Is there a new Mayor in town?  [See important UPDATE below]

COLUMBIA, Mo 5/23/14 (Beat Byte) -- Columbia Mayor Bob McDavid yesterday took the unusual step of announcing a press conference, not for himself but for another Council member. 

"Council member Ginny Chadwick will issue a statement addressing the newest referendum, and resulting loss of nearly half-million dollars in infrastructure funding," McDavid wrote on his Facebook page.   
 
The newly-elected First Ward Councilwoman will ostensibly address the latest Repeal 6214 citizen petition, launched Monday after Council members voted 5-1 for a slightly-modified six-story student apartment building downtown.   Chadwick has publicly opposed the effort in Council hearings and elsewhere.    

"Signing a new petition will simply divide us when we are ready to work together to change C-2 zoning and developer fees," she explained on her Facebook page. 

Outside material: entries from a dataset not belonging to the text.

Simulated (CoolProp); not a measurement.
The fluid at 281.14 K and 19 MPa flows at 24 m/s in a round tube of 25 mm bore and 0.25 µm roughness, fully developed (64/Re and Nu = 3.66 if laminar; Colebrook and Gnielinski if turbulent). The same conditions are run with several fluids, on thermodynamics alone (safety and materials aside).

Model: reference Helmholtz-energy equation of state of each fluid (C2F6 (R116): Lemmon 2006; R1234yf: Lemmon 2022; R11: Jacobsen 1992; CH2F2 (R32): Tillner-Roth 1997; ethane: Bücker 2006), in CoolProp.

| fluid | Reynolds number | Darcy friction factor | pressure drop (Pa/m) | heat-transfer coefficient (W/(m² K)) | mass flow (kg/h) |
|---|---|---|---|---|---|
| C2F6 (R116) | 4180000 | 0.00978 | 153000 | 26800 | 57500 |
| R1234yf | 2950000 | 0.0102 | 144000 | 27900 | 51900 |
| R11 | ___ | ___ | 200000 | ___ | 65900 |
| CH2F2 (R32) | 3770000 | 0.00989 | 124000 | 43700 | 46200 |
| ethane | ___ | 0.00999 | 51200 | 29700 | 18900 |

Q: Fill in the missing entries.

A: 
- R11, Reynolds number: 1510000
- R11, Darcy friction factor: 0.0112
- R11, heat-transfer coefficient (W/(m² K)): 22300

McDavid may have announced her conference on his Facebook page to assure Repeal 6214 members heard about it.  The Councilwoman blocked many of them from her Facebook page -- where she also announced the press conference -- after they disagreed with her assessment of the apartment project.    She also blocked this publication and scrubbed the debate from her page.    
 
Minneapolis-based Opus Development will build the apartments, which prompted a first petition effort in March.  Validating signatures for weeks, Columbia city clerk Sheela Amin predicted Monday Repeal 6214 would deliver enough valid signatures to force either a new Council vote or public ballot on the Opus project in November. 

Councilwoman Chadwick led the charge to approve the new agreement with Opus, which effectively short-circuits the original petition.   Her press conference is at 3:30 p.m. today, Friday, May 23, in Conference Room 1A, City Hall, 701 E. Broadway.  


UPDATE:   Repeal 6214 to hold press conference at 3 PM today, same location.

WHERE: Outside of City Hall, 701 E. Broadway

WHAT: Repeal spokesperson Jeremy Root will issue a statement addressing Bill 130-14 and efforts to interfere with citizens' exercise of rights. Supporters will be available to answer questions from the media.

Friday, May 23, 2014

COLUMBIA -- More than 4,100 citizens of Columbia signed a petition to repeal Ordinance 62-14, authorizing the City Manager to approve the Opus student housing development at 8th and Locust in the heart of Columbia's downtown. 

On Monday, May 19, City Clerk Sheela Amin announced that the preliminary returns show that the citizens have submitted sufficient signatures to repeal this ordinance.

Rather than permitting the referendum process to continue for Bill 62-14, the City Council has taken action to thwart the exercise of these rights, which are guaranteed under the Columbia Charter and the U.S. Constitution. In the middle of the repeal process, the Council introduced and passed Bill 130-14 authorizing the identical development agreement.

At 3:00 PM today, Repeal 62-14 will have a press conference outside of Columbia City Hall to announce the effort to repeal the identical ordinance, Bill 130-14. The citizens of Columbia who have already objected to this development agreement through the petition process are left with no choice but to undertake the effort again.

"Certain members of the City Council and the Mayor are trying to intimidate citizens of Columbia into abandoning their rights," said Jeremy Root, repeal spokesperson. "The brave citizens of this community will not abandon their principles in the face of these threats and unlawful actions by our city leaders."